Thanksgiving can put a heavy burden on the host. We've assembled five appetizers that are quick and easy to prep. Some, like our risotto balls and goat-cheese figs, cater to vegetarian diets, so you can be sure to please all your guests. Even if you're not hosting the meal, bring one of these trendy appetizers to a gathering and impress your family. They don't need to know it only took you 20 minutes to make those antipasto skewers.

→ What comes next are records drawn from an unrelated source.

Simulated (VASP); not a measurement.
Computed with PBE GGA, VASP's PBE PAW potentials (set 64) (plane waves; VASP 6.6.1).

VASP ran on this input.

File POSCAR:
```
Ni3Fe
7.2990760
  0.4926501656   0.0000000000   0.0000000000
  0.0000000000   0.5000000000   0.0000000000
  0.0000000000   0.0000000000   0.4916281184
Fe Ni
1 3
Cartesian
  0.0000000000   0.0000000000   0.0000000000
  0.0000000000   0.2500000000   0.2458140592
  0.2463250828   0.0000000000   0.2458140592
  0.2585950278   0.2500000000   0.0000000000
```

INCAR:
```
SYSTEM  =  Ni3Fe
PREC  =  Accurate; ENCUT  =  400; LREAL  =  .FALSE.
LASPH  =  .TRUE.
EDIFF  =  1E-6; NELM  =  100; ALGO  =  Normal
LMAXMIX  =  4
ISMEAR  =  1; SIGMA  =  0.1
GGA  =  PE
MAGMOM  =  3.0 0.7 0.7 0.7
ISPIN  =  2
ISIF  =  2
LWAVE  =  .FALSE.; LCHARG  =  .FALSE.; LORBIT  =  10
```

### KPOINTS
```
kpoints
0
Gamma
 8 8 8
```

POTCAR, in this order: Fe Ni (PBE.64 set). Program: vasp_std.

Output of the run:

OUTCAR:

Emily Young, Times correspondent
Thyme Roasted Walnuts
Seasoned nuts are a healthy and sophisticated appetizer. Plus, you can make them up to 8 hours in advance. Try roasting the walnuts the morning of Thanksgiving, then store them in an airtight container at room temperature until guests arrive. When ready to make, chop 2 cups roasted walnuts. You want them to be very coarsely chopped. Chop 1 tablespoon thyme. Place the walnuts on a rimmed baking sheet. It's important that it's rimmed so the ingredients don't fall off when you mix them. Drizzle 2 tablespoons olive oil over the walnuts, then add thyme and ½ teaspoon salt. Toss until nuts are coated. Bake 10 to 15 minutes, or until walnuts are golden brown and fragrant. Recipe adapted from Bon Appétit.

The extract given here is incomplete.